5.1. Alluxio Cache Service

A common optimization to improve Presto query latency is to cache the working set to avoid unnecessary I/O from remote data sources or through a slow network. This section describes different options to leverage Alluxio as a caching layer for Presto.

Using Alluxio File System

Presto can easily use Alluxio as a distributed caching file system on top of persistent storages, including file systems like HDFS or object stores like AWS S3, GCP, Azure blob store. Users may either preload data into Alluxio using Alluxio command-lines before running Presto queries, or simply rely on Alluxio to transparently cache the most recently or frequently accessed data based on the data access pattern.

To connect Presto to an Alluxio file system, Hive connector is used to query a Hive metastore where its tables pointing to alluxio:// address. Refer to the Hive Connector documentation to learn how to configure Alluxio file system in Presto.

Using Alluxio Structured Data Service

In addition to caching data as a file system, Alluxio can further provide data abstracted as tables and via the Alluxio Structured Data Service. The Alluxio catalog is the main component responsible for managing the structured data metadata, and caching that information from the underlying table metastore (such as Hive Metastore). After an existing table metastore is attached to the Alluxio catalog, the catalog will cache the table metadata from the underlying metastore, and serve that information to Presto. When Presto accesses the Alluxio catalog for table metadata, the Alluxio catalog will automatically use the Alluxio locations of the files, which removes the need to modify any locations in the existing Hive Metastore. Therefore, when Presto is using the Alluxio catalog, the table metadata is cached in the catalog, and the file contents are cached with Alluxio’s file system caching.
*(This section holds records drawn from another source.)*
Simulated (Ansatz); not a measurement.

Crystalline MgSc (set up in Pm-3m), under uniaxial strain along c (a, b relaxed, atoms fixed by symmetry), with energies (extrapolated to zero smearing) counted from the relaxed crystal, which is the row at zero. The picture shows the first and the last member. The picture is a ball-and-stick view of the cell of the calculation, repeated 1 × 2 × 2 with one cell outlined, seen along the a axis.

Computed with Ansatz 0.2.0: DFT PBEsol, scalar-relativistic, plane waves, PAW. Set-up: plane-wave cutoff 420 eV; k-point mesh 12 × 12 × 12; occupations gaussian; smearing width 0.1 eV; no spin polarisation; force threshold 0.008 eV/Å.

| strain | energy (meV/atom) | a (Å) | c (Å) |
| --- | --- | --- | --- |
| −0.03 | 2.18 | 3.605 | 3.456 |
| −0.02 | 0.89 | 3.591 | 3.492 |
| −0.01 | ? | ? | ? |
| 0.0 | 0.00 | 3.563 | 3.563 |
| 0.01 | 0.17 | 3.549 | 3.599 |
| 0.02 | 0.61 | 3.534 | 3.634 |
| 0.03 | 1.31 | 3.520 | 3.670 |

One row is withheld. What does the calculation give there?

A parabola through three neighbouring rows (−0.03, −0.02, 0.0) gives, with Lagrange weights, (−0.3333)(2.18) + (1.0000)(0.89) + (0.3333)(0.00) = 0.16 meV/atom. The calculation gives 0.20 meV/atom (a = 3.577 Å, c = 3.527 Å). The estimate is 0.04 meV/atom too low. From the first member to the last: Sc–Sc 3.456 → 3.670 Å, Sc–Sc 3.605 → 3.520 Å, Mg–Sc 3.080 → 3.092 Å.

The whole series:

For example, a user can attach an existing Hive Metastore to the Alluxio catalog:

  1. ./bin/alluxio table attachdb hive thrift://METASTORE_HOSTNAME:9083 hive_db_name

Then configure a Presto catalog to connect to the Alluxio catalog:

  1. connector.name=hive-hadoop2
  2. hive.metastore=alluxio
  3. hive.metastore.alluxio.master.address=ALLUXIO_HOSTNAME:19998

Now, Presto queries can utilize both the file caching and structured data caching provided by Alluxio. Please read Hive Connector for more details.